Carl Feynman 28 Mar 2023 17:14 UTC
28 points
9
Models with long-term memory are very hard to train. Instead of being able to compute a weight update after seeing a single input, you have to run in a long loop of ”put thing in memory, take thing out, compute with it, etc” before you can compute a weight update. It’s not a priori impossible, but nobody’s managed to get it to work. Evolution has figured out how to do it because it’s willing to waste an entire lifetime to get a single noisy update.
People have been working on this for years. It’s remarkable (in retrospect, to me) that we’ve gotten as far as we have without long term memory.

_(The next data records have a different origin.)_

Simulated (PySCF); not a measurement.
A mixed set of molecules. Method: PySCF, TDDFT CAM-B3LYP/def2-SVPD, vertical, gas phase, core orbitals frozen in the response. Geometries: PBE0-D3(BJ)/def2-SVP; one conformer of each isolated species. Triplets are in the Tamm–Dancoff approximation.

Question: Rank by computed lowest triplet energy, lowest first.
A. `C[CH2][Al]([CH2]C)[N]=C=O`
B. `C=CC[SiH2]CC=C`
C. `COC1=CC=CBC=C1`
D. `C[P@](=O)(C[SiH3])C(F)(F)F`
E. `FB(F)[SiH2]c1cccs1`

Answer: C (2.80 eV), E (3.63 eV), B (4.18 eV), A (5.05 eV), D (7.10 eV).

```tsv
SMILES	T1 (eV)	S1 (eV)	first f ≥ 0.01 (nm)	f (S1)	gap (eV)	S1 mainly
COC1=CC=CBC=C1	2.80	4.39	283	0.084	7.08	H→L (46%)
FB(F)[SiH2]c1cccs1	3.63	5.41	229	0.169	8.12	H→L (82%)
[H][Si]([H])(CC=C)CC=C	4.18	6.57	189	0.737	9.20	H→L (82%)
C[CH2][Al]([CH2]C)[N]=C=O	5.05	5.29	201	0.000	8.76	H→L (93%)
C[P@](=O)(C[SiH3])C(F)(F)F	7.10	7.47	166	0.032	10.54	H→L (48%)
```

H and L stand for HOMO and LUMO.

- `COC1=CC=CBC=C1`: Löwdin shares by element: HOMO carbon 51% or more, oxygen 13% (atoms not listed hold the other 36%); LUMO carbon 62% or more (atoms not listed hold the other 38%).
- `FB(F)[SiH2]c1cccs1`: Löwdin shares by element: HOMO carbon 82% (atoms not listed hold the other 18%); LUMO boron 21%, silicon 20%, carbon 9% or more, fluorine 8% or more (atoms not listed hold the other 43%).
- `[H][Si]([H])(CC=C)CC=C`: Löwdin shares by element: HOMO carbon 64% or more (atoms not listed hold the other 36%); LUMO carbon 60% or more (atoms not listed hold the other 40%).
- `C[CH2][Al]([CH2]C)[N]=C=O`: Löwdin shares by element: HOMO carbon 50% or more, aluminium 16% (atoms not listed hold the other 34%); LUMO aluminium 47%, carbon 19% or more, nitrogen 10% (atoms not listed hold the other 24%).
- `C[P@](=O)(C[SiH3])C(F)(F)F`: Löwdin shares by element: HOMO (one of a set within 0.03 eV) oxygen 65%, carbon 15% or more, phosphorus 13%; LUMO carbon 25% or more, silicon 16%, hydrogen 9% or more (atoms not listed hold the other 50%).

- jacopo 28 Mar 2023 19:42 UTC
  3 points
  0
  Parent
  Isn’t that the point of the original transformer paper? I have not actually read it, just going by summaries read here and there.
  
  If I don’t misremember RNN should be expecially difficult to train in parallel
  - Carl Feynman 28 Mar 2023 23:41 UTC
    5 points
    0
    Parent
    Transformers take O(n^2) computation for a context window of size n, because they effectively feed everything inside the context window to every layer. It provides the benefits of a small memory, but it doesn’t scale. It has no way of remembering things from before the context window, so it’s like a human with a busted hippocampus (Korsakoff’s syndrome) who can‘t make new memories.
- Noosphere89 28 Mar 2023 17:29 UTC
  3 points
  2
  Parent
  I suspect much of the reason we didn’t need much long term memory is that we can increase the context window pretty cheaply, thus long-term memory is deprioritized.